Chai Update: Explainability, Name Validation, New Entities & Formats, Wikidata

The next update after Boldo has to start with C, and so it’s Chai this time (no, corona does not qualify).

It has been a busy year. With more users and new use cases come more feature requests, and we worked hard to implement them.

Explainability

In the moderation space, it helps to provide a cue why the system classified a message as problematic. Human moderators are often stressed, overworked, and overwhelmed, while natural language processing is bound not to be 100% error-free. Reducing their task to a simple “sanity check” whether the system understood the utterance makes them more productive and more consistent. When the explain setting is set to true, Tisane provides a short snippet describing the reasoning (settings: read more here).

JSON response including an explanation
Pinpointing problematic content

Name Parsing & Validation

Many communities require users to enter real names. Some users prefer not to, for different reasons. In some cases, there is a need to break down a full name into constituents, such as given name, surname, middle name, etc.
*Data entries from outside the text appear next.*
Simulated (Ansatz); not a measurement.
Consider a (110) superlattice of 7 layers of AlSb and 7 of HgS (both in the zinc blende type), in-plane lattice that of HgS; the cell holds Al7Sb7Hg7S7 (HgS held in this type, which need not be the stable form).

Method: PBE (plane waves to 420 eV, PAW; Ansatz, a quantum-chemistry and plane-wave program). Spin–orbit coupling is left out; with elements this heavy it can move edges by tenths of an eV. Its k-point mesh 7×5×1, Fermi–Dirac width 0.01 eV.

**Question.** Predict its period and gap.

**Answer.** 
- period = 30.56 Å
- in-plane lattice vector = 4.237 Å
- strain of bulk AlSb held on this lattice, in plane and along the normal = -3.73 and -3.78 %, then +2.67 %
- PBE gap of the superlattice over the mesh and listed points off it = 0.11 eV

Tisane now provides methods to:

  • parse names into constituents, extracting the components
  • validate names, tagging names of important people, spiritual beings, and fictional characters. No more Boba Fett or Satan as a real name!
  • compare names in the same or different languages, producing a list of differences
JSON response recognizing a name as that of an 'important person'
JSON response recognizing a name as that of an “important person”

Read more about name-related methods.

Wikidata Everywhere

Wikidata IDs are now supported at the level of entities, topics, and even some non-entity words.

Imagine deducing geographic coordinates, Britannica article ID, or semantic properties from text that went through Tisane!

New Formats, Entity Types, Abuse Types

Different content formats may have different logic tied to them, especially when the context is lacking. With new requirements, we added two new formats:

  • search to screen search queries
  • alias to screen user names in online communities
Example of search query screening

With more law enforcement vendors adopting Tisane, we were asked to add entity types of interest to the law enforcement, specifically:

  • weight
  • bank_account 
  • credit_card, including subtypes representing the major credit card types
  • credential, with optional subtypes md5 and sha-1
  • crypto for major cryptocurrency addresses

and more. See all the types here.

We also added two more types to tag problematic content:

  • adult_only, for activities allowed in adult communities but restricted for minors (e.g. consuming alcohol)
  • mental_issues, for signs of depression and suicidal thoughts

Miscellaneous

As always, we keep honing and enhancing our language models, as well as throughput and stability of Tisane.